Before you begin choosing your individual investments you need to consider your asset allocation.
Asset allocation is your portfolio’s blend of stocks, bonds and cash. Finding the best asset mix is crucial if you want to meet your goals.
Rules of thumb
A typical balanced asset allocation is 40% fixed income and 60% equities.
A common rule of thumb is that a retirement portfolio should have a percentage of equities equal to one hundred minus your age, and the rest in fixed income investments. Recently that rule has been updated to 120 minus your age.
The trouble with averages and rules of thumb is they provide only general information. They are not tailored to your specific needs.
Calculators to get you started
There are a variety of online calculators, such as bankrate or smartasset, which are designed to help you create a balanced portfolio of investments by determining your optimal asset mix. Since they use your age, ability to tolerate risk and other factors, they can be a good place to start your analysis.
Most calculators are set up to assist you with retirement needs, but they can be used for any medium to long-term goal.

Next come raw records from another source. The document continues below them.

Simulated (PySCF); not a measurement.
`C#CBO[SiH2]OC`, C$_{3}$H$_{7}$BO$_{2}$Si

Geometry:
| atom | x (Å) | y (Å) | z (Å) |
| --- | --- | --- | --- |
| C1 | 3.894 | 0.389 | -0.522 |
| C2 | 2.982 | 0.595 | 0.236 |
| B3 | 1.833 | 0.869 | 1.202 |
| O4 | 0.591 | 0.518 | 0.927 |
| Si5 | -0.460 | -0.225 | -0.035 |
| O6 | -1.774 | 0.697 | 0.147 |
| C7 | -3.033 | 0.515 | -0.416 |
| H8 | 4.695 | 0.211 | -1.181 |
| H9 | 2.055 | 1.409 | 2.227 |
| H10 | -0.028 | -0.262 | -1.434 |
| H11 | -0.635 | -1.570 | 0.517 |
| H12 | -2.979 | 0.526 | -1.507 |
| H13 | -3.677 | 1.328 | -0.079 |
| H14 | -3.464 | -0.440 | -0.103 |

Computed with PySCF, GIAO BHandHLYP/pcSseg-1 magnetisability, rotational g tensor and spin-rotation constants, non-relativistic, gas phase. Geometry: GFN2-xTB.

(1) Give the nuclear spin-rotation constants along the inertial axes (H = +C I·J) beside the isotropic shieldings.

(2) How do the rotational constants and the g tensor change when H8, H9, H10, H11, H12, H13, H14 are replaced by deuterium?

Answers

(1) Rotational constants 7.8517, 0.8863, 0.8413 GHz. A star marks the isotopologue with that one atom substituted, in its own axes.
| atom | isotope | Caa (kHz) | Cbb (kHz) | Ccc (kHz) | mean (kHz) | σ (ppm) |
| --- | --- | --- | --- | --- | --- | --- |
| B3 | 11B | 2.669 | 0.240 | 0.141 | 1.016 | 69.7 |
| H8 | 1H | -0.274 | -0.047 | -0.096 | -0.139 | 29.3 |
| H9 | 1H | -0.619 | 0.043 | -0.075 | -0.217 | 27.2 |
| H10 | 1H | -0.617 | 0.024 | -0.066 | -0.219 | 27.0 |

Once you’ve decided on your goal, you only need four other pieces of information:
- How much money you need for your goal.
- The number of years until your goal is reached.
- How much you can invest right now (or have invested already).
- How much you can contribute each month.
Limitations of asset allocation tools
If you use several different online asset allocation tools, you may get as many different recommendations for what your asset mix should be. That’s because every tool uses a different set of assumptions, for example inflation rates or returns for each asset class. Some calculators let you put in your own figures for these.
You may find your goal is unattainable with the inputs you submitted. You can play around with the figures, but be very careful about the assumptions you are making, or increasing your weightings in equities to increase returns.
As with rules of thumb, calculators offer general information. For example, someone with stable employment, a generous pension plan and no heirs will likely choose a less conservative asset allocation than a freelancer with three preschoolers, even if the other figures are the same.
Related: The real cost of investing
When I used Bankrate, my recommendation was 25% cash/ 26% bonds/ 49% stocks. I may be a bit more aggressive than others my age because this seems too conservative to me. Personally, I would not hold that large of an amount in cash unless I had some purpose in mind.
Rethinking your risk tolerance
Many of our investment decisions are based on our comfort with taking risks and the right balance of investments for each stage in your life.
People tend to be over optimistic about returns and their own risk tolerance.
When determining risk tolerance try to do so from a long-term perspective. Many of us are influenced by recent events: taking a too conservative approach when markets are volatile and being too aggressive after a long positive stretch.
You also need to think about the likelihood of your needing to withdraw your investments for any reason in the future. This is tough because you just don’t know what the future brings.
Finding the right mix of investments is an essential part of reaching your financial goals, whether you are just starting to invest and retirement seems far way, or you will need your money in the next few years.
But don’t stop there. Revisit your portfolio at least once a year. Normally your asset mix won’t change from year to year, so you can rebalance your existing investments back to your desired allocation, or adjust future contributions appropriately.
Once your situation changes – getting closer to your goal, for example – you need to adjust your holdings. You can see how asset mixes change in target date mutual funds (also known as life-cycle funds) for a good ballpark. Select the profile that most reflects you.